On September 14, 2021, on the website of the Dutch courts a judgment of the District Court of The Hague (Rechtbank Den Haag) in Case AWB - 19 _ 7734 was published (ECLI:NL:RBDHA:2021:9742).
The taxpayer in the underlying case was incorporated on March 7, 2017 and is part of an international group that is active in the extraction of oil and gas. The taxpayer was incorporated to assume the central holding and financing function of the group. The taxpayer uses the Euro for both its annual accounts and tax purposes.
On April 7, 2017, the taxpayer acquired a stake in the Norwegian company Lundin Norway AS (LNAS) from a sister company. The purchase price amounted to approximately USD 7.1 billion (approximately EUR 6.7 billion). The taxpayer has entered into a USD-loan to finance the acquisition of LNAS.
LNAS's currency is the Norwegian Krone (NOK). LNAS prepares its annual accounts and its tax returns in NOK. LNAS is active in the oil extraction business and the sale of oil. The sale of produced oil and gas takes place in USD. LNAS' assets consist almost entirely out of capitalized expenses and licenses to exploit oil and gas fields. The value of these assets is depending on the oil price, which on its turn is denominated in USD.
The taxpayer valued its participation in LNAS at acquisition price or lower going-concern value. As a result of a change in the USD/EUR exchange rate, the taxpayer has impaired the balance sheet valuation of its participation in LNAS with approximately EUR 151.7 million in its 2017 financial statements.

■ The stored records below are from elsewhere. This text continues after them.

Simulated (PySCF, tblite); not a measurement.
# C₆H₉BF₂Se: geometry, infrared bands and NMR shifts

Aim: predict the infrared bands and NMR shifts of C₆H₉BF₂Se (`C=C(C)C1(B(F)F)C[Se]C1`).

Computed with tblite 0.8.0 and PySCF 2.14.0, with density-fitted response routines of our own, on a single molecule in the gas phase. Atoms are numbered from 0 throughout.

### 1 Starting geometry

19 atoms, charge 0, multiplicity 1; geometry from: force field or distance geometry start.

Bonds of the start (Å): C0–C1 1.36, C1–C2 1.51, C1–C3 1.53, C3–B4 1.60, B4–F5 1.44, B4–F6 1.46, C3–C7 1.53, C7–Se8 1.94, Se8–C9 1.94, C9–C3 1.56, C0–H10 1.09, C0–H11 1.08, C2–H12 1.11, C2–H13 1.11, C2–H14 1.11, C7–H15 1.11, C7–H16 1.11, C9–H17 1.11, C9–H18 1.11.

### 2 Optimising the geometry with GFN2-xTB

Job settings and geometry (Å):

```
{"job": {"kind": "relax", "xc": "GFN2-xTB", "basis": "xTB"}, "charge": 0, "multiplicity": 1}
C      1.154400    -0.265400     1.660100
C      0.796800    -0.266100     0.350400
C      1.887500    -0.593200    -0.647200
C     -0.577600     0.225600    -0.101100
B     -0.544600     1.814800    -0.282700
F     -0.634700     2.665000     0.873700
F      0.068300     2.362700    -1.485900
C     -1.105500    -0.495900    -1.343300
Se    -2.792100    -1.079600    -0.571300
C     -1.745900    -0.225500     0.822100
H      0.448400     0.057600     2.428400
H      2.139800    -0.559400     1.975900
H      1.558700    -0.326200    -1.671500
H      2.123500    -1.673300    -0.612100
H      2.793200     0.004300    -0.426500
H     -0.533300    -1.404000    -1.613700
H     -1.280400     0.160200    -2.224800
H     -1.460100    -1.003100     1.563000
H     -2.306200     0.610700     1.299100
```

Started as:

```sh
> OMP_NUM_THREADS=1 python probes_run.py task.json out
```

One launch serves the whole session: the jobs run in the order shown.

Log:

The taxpayer has filed a request with the Dutch tax authorities pursuant to Article 13, paragraph 7, of the Dutch corporate income tax Act. The Dutch tax authorities have denied the request. The taxpayer has filed a contest against the decision of the tax authorities. The contest was also denied. And now the taxpayer has appealed against the latter decision of the tax authorities.
The taxpayer and the tax authorities are disputing whether (or not) the USD-loan functions as a hedge for a currency exchange risk that is incurred with respect to the participation in LNAS, as referred to in Article 13, paragraph 7, of the Dutch corporate income tax Act. Parties are not disputing the amount involved.
From the analysis of the court
Pursuant to Article 13, paragraph 1, of the Dutch corporate income tax Act, profits arising from a participation, as well as the costs incurred with respect to the acquisition and/or the disposal of that participation, are not taken into account when determining the taxable profit (the participation exemption).
Article 13, paragraph 7, of the Dutch corporate income tax Act contains an exception to the main rule as laid down in Article 13, paragraph 1 of the Dutch corporate income tax Act. Article 13, paragraph 7, of the Dutch corporate income tax Act reads as follows:
“If the Inspector has established in advance, by a decision that is open to objection, possibly subject to further conditions, that a legal act serves to hedge the currency exchange risk that is incurred with respect to a participation, a profit from said legal act is considered to be one of the profits from the participation.”
In the parliamentary history the following stated about this provision:
“(…) The seventh paragraph also concerns an extension of the concept of benefits and relates to the regulation regarding the hedging of currency exchange risks incurred with respect to participations. This regulation was previously included in the first paragraph. The phrase included in the old text, in which it was stipulated that a loan obtained for the acquisition of a participation is not a legal act intended to hedge the currency exchange risk, has not been included in the new text. Better than under the old wording, the new text does justice to the purport of this regulation. As a result, it is now also possible that, on request, the participation exemption can also be applied to currency exchange results realized on a loan obtained for the acquisition of said participation, insofar as these currency exchange results serve to hedge the currency exchange risk that is incurred with the participation itself.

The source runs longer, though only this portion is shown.